Fashion Landmark Detection with CNN

Project Summary

The problem to be solved in this project was detecting (the coordinates of 8) keypoints on pictures of garments with a deep learning model. The problem was inspired from Fashion Landmark Detection in the Wild by Liu et al, who also provided the dataset.

With a supervised learning learning algorithm I was able to make the most of the massive, hand-labelled dataset of over 100,000 images. In feature selection I reused some existing features from the dataset, but some preprocessing still took place.

I chose TensorFlow as my machine learning platform due to its extensive and adequately documented libraries. Given this was a computer vision problem I chose to design a convolutional neural network and explore tuning hyperparameters to increase performance.

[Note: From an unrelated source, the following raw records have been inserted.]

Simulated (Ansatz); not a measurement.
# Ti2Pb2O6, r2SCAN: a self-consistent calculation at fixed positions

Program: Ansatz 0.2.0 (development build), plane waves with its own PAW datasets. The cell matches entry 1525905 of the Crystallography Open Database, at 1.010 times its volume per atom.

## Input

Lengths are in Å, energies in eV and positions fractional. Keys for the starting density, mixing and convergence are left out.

The focus of this project was learning how to use Google’s machine learning library TensorFlow. This was achieved by writing a training loop from scratch along with a deep learning model of my own. Additional to the code, I wrote an accompanying dissertation where I presented my findings and lessons and discussed the state of computer vision in 2020. In it, I disentangle the broad field into problems to be solved, why they need to be solved and the algorithms already in existence.

This project was completed 27/05/2020. The code can be found on my GitHub page.

Keywords

Python3, CNN, ConvNet, TensorFlow, Pillow, pandas, computer-vision, ml-pipeline

Delivery

Coming into this project I had already coded quick implementations with Keras, which is a high level API that runs on top of TensorFlow. That proved to be useful when I took on this project because I knew where to start. The TF documentation was also of great help despite some missing entries. In the case of missing entries I could easily access TensorFlow source code on GitHub. As this was my first time coding with this library, I first did an exercise: Coding the VGG16 network from scratch using TensorFlow attributes and methods.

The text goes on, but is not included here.